America’s Uncle Creep Weighs In Again

Alan Dershowitz, better known as “America’s Uncle Creep,” once argued 15 was a “reasonable” age of consent—because nothing says Harvard law scholar like drafting legislation for prom night. He insists it’s a constitutional issue, not a moral one, which is exactly what every guy with Epstein on speed dial would say.

CAMBRIDGE, MA – In a shocking development that surprised absolutely no one, Harvard Law’s most awkward houseguest, Alan Dershowitz — widely known as “America’s Uncle Creep” — has once again reminded the world that when it comes to the age of consent, he’s got opinions nobody asked for.

Dershowitz, whose resume already includes defending O.J., Epstein, and apparently Satan during a slow news week, previously argued in a 1997 op-ed that 15 was a “reasonable” age of consent. Because nothing says “distinguished legal mind” like trying to legislate prom night.

When asked recently about his past comments, Dershowitz doubled down, insisting that it wasn’t a moral stance, but a constitutional one — the legal equivalent of “I’m not a creep, I’m just really into technicalities.” Scholars noted this is the same argument used by every middle-aged guy in cargo shorts who insists that “technically, it’s not illegal to grill shirtless in a Chuck E. Cheese parking lot.”

“Look, it’s about constitutional consistency,” Dershowitz explained, carefully polishing his collection of signed Epstein flight logs. “If a teenager has the right to terminate a pregnancy, shouldn’t they also have the right to… well, you get it.” Unfortunately, yes Alan, we all get it, and we’d like to stop getting it immediately.

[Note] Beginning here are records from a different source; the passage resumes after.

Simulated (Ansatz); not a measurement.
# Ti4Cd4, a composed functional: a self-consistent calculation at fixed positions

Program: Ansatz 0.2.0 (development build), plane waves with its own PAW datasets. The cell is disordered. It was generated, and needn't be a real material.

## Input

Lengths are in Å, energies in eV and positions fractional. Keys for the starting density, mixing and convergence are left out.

Critics have suggested Dershowitz focus on less creepy causes, such as the right to free Wi-Fi, or the constitutional protection of socks with sandals. But sources close to Dershowitz say he remains committed to being the weird uncle at America’s legal family reunion — the one you pray doesn’t corner you with a glass of sherry to talk about “bodily autonomy.”

For now, Dershowitz insists his position is “strictly academic,” which is exactly what every uncomfortable Thanksgiving dinner table says before changing the subject to football.